Monday, January 30th, 2012

Nebraska web firm “elevating” quality of brand management

June 22, 2010 by  
Filed under News

The benefits of a powerful brand are obvious. When an unexpected sneeze coats your hands with mucus, chances are you don’t ask someone to hand you a “facial tissue.” You probably ask for a Kleenex. Likewise, a child with a scraped knee will be far more inclined to request a Band-Aid on the wound, rather than an “adhesive strip.” But brand potency isn’t just important for multinational corporations and massive industrial conglomerates. Small businesses especially benefit from excellent branding, and that’s why Jake Stutzman is around.

“Everything you do plays into your brand, from how you answer the phone to how people experience your web site,” said Stutzman, founder of elevate, a firm that specializes in all aspects of web presence, from development and design to graphics and branding. “Branding is your brick and mortar: When people walk in your door, how do they feel? If business owners and entrepreneurs aren’t looking closely at their brand, they’re not just shooting themselves in the foot… they’re cutting off both feet.”

But while branding is key to the services elevate provides, it’s by no means the company’s only trick. Ultimately, elevate is about evolution, adaptation.

“Really, our passion is technology and interface design; not just web, but mobile devices, and who knows where things are going to go with iPads and tablets,” Stutzman said. “We’re just trying to stay up on all that. That’s what elevate is.”

Stutzman started elevate in 2004, as a way to focus his full service advertising chops in new directions. Since then, the company’s juggled an impressive parade of clients. Although based out of Hastings, Nebraska, elevate’s customer list shows big names such as ESPN and Caterpillar wedged in among an array of small local businesses. While elevate’s “bread and butter” remains national and international clients, Stutzman said he’ll jump at the chance to work with a passionate local entrepreneur.

“I love getting a call from an entrepreneur who has an idea and says, ‘I want to build this web application or this business from the ground floor.’ I love coming in at the point,” Stutzman said. “Working for big corporations is great and the money is decent, but the process isn’t as engaging — there’s a lot of fussing with procedures that hinders the creative process. I really love to work with small business where that red tape isn’t there.”

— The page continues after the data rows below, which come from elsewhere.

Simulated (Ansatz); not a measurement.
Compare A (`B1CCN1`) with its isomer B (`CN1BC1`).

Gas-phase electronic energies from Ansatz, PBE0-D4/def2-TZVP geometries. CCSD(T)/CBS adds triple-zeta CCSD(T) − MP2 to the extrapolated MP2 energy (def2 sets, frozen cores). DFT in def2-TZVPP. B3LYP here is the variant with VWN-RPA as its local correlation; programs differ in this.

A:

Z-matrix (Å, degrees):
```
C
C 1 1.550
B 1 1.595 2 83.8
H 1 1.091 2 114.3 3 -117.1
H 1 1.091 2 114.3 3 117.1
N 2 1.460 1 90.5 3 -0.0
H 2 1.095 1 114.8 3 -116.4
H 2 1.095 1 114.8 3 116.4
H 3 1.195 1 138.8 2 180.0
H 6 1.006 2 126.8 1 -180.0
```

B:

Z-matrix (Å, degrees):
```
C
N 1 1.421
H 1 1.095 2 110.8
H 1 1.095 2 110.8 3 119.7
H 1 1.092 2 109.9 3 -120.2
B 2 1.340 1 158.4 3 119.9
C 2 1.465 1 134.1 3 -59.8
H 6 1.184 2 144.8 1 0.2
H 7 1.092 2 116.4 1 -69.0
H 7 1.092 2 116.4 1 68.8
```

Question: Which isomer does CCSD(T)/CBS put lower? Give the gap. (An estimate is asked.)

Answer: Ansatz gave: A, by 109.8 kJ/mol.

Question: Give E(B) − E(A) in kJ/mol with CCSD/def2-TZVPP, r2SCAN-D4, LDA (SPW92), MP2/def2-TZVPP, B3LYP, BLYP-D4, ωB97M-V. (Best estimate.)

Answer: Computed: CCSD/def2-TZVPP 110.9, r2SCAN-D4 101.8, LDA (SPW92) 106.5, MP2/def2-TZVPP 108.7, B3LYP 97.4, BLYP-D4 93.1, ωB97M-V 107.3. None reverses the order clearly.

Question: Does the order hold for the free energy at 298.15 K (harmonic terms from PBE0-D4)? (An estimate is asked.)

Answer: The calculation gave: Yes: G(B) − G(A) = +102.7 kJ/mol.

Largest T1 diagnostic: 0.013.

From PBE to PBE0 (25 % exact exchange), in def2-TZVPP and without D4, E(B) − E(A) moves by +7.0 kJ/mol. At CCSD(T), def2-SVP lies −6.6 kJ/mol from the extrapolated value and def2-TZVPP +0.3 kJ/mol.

And ultimately, their generally receptive ideology is what benefits small businesses most. There was a time when web applications and web sites were mutually exclusive concepts; today, the sundry media platforms available to businesses are slowly merging, to the point where it’s difficult to have one without the other. And if a company is looking to restructure its image, it needs to utilize the full range of online tools at its disposal.

“When we have a company that’s looking for help with branding, they may just say, ‘We need a logo.’ Well, yeah… you need a logo, but you need so much more than that,” Stutzman said. “What we do is essential in the life of a business.”